Our clients in the NGO and education sectors often commission risk assessment reports due to their strict governance requirements. However, public and private organisations alike can benefit from risk assessment monitoring – penalties in areas such as taxation or employment law issues will apply to both sectors. In some cases, non-compliance can lead to blacklisting from the country. The reports assess the individual, current circumstances of the company’s operations in their chosen country, and shed light on operational red flags and recommendations. No two scenarios are ever the same, and the reports are therefore bespoke to your needs.

In this article, we discuss the importance of risk awareness into the planning and implementation of your overseas projects. We look at five frequently flagged topics in our risk assessment reports to help you prioritise your planning.

1. Determining Potential Risk of Permanent Establishment

Permanent Establishment is a fixed place of business liable for income or corporate taxation purposes. It ascertains whether a business has sufficient permanent operations in another location to create a taxable presence. This can include individual workers or employees operating on behalf of the organisation in another location. If those workers have been given the authority to enact contracts on the organisation’s behalf, there is risk of permanent establishment.

Penalties or payment of backdated taxes at home and abroad may be payable by organisations deemed to be permanently established in an overseas location. Risk assessment reports will explore your operations in-country, existing taxation arrangements, double-taxation treaties and how these could contribute to a risk of permanent establishment.

2. Is Your Entity Correctly Registered?

Entities should be registered in accordance with local laws, and charities and NGOs are subject to particular registration requirements. In Tanzania, NGOs must register in line with the Non-Government Organisation Act 2002, as amended by Act 11/2005. This act includes local definitions of international and domestic NGOs, and provides the specific registration processes and ongoing compliance requirements. A risk assessment report will look at your existing registrations and advise the correct procedure in line with local law. Mauve can also carry out the registration and ongoing administration if required.
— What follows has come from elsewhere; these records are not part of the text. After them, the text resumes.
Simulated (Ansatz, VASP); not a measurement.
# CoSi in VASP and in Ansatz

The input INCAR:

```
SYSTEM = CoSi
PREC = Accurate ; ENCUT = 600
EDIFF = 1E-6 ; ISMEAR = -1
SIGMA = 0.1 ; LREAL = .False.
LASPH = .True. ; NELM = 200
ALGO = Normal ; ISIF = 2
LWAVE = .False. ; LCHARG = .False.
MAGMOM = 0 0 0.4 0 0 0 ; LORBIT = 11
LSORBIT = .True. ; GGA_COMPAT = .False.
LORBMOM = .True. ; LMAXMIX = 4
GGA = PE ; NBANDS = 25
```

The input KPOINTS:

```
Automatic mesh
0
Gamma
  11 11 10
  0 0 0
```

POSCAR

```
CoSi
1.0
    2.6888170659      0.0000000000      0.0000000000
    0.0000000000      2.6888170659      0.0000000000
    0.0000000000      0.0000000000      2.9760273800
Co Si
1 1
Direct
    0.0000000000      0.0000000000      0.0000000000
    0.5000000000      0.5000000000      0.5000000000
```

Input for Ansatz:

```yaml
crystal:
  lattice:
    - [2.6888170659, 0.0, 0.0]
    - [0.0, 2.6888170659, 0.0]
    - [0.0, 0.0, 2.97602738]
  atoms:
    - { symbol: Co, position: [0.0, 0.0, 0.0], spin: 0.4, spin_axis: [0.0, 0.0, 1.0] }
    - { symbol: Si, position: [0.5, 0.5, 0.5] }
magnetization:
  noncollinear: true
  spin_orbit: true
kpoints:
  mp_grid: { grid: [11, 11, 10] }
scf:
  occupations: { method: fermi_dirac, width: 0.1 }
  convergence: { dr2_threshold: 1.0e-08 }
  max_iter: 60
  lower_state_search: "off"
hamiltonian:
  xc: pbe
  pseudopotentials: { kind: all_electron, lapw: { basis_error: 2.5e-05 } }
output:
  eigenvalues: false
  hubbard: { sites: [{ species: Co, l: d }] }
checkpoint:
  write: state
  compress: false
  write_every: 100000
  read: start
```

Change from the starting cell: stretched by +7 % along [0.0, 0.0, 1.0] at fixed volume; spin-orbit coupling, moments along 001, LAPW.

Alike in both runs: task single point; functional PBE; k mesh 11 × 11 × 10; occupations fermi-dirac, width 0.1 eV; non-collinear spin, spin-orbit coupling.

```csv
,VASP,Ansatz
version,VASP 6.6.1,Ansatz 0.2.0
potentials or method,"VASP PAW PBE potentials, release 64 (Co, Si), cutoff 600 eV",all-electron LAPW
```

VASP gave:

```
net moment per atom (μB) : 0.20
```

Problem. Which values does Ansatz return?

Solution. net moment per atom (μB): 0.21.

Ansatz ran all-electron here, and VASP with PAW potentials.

3. Tax and Accounting Compliance

Overseas tax laws can differ from country-to-country and this can lead to increased potential for risk. Penalties for tax non-compliance can greatly impact the success of your project and damage your local reputation, so awareness of risk is vital. Risk assessment reports will look at VAT registration, employer payroll registrations, statutory contributions for tax and social security, and any other necessary fiscal considerations.

4. Alerting to Contracts and Labour Law Issues

Use of existing contract templates is not always permissible under local law. Some countries have statutory employment contract templates with certain mandatory provisions, determined by role or sector. Risks also may arise in the incorrect application of local labour law, for example following incorrect termination procedures. Risk assessment reports can explore individual scenarios or the company’s internal procedures and contract management as a whole, mapping them against local employment law to flag any risks.

5. Disguised Employment Risks

International projects often require rapid deployment of staff in-country. The worker may enter as a short-term volunteer, temp or contractor, and then the project term is extended. Incorrect categorisation of workers may result; this is something many countries are clamping down upon. In the UK, IR35 governs deemed employees that are incorrectly classified as contractors; public bodies must determine if their contractors fall inside or outside of IR35 rules. Contractors found to be inside IR35 may be deemed “disguised employees” and both the worker and contracting organisation will be liable for income taxation and penalties.

Risks can also arise if the worker has entered the country on one type of visa but the conditions of their employment change. For example, if they enter on a volunteer visa and then receive a full-time position with a charity, they should apply for a work permit. Volunteers receiving a monthly stipend for their services could be at risk of incorrect employment classification, as this may be seen as a salary in certain locations.

Risk assessment reports can assess the circumstances of one employee or whole teams and determine any liabilities for the organisation. Any resulting registration, enrollment or visa applications can be carried out by Mauve.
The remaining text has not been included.